Citizen data scientists, Idoine continues, are “‘power users’ who can perform both simple and moderately sophisticated analytical tasks that would previously have required more expertise,” she says. “They do not replace the experts, as they do not have the specific, advanced data science expertise to do so. But they certainly bring their OWN expertise and unique skills to the process.”
There are a variety of job titles that citizen data scientists might have in the real world, and many of them are some variation on the business analyst role. Depending on the industry, a company may have several experienced analysts in finance, marketing, or logistics that they can turn to for answers on tough questions.
Many of these business analysts are fluent in SQL, which has been data’s lingua franca for decades. Knowing how to write a SQL query to get answers out of relational databases remains a critical skill in today’s marketplace. After all, there’s a lot of business data storedi n relational databases.
But increasingly, the analysts are being asked to get answers from data that’s not sitting in a relational database and therefore can’t be easily queried through SQL. These analysts – these citizen data scientists – are being asked to work with machine learning models that can generate predictions from a range of data types being collected by the company. SQL is definitely helpful here, but knowing how to leverage other tools and technologies, such as Python statistical libraries or Jupyter notebooks, can take them farther.
DataRobot develops a proprietary data science and machine learning automation platform that’s also finding plenty of usage among the non-data-scientist set. According to Jen Underwood, a business intelligence industry veteran who was recently hired as DataRobot’s director of product marketing, says there’s a spectrum of users.
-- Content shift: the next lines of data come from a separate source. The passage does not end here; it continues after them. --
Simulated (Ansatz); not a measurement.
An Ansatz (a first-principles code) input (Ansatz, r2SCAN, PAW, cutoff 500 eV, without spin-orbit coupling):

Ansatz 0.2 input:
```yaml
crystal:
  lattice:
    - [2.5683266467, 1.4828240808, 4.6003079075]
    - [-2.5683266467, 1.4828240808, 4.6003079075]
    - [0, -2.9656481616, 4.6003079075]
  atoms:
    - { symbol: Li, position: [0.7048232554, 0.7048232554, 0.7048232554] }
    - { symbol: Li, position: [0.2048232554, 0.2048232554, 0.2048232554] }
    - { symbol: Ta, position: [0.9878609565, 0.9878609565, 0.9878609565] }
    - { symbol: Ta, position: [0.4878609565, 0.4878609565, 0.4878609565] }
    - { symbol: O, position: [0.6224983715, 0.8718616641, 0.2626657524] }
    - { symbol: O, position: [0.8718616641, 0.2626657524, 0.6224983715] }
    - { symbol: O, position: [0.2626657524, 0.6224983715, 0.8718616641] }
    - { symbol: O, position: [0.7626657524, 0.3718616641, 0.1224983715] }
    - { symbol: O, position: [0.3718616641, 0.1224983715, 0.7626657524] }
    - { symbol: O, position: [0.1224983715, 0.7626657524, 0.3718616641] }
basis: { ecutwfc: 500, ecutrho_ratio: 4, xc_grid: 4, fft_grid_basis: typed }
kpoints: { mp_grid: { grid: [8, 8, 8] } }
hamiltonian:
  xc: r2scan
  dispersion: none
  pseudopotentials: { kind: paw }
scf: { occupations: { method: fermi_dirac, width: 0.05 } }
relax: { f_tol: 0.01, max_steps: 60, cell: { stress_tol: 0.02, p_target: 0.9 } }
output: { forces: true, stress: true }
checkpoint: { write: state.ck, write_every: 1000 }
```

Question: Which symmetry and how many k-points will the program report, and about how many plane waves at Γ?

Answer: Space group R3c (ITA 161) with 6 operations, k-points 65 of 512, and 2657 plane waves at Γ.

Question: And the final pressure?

“Almost half of the customers successful with DataRobot today are in this business analytics segment,” she told Datanami recently. “It’s fascinating. These were things that certainly were not done in the past.”
DataRobot helps citizen data scientists swing above their weight through the power of automation. The company’s platform essentially puts up “guard rails” that guide analysts, power users, and even application developers through the machine learning process – including algorithms selection, feature engineering, model training, and deployment – and hopefully prevents them from making mistakes.
“There’s a lot happening behind the scenes that folks don’t realize necessarily is happening,” Underwood says. “When I was doing data science, I would run one algorithm at a time. ‘Ok let’s wait until it ends, see how it does, and try another, one at a time.’ [With DataRobot] a lot of the steps I was taking are now automated, in addition to running the algorithms concurrently and ranking them.”
While DataRobot enables citizen data science by automating model management and accelerating training, it often leaves other aspects of data science – specifically the time-intensive data preparation and transformation tasks – to others. That’s where its partner Trifacta comes in.
Trifacta’s Data Wrangler software uses a variety of techniques (including machine learning) to automate the data cleansing tasks. It’s been well-documented that data scientists spend upwards of 80% of their time manually prepping data to make sure the machine learning algorithms give the most accurate answers. What better way to turbo-charge data science progress in a company by putting the data-prep phase in the hands of citizen data scientists?
Trifacta recently conducted a persona study for users of its software and discovered there was a huge variety of people with a large number of titles using its software. “Their job title doesn’t have that much correlation to what they do on a daily basis,” says Wei Zheng, Trifacta’s vice president of products.
That is basically what you would expect to find when data science moves from the ivory tower to the self-service world. As big data technology progresses, data science capabilities that were previously restricted to the domain of a few highly skilled individuals are now accessed through a much wider pool of interested parties. It’s the democratization of data science, and the beneficiaries are data science citizens and the companies they serve.
“You don’t need to be an advanced or an official data scientist to be able to, for example, understand churn or how do you want to model your customer retention, or all these use cases that previously would take much higher technical skills to do end-to-end,” Zheng says. “It’s crazy to me how much we’ve advanced.”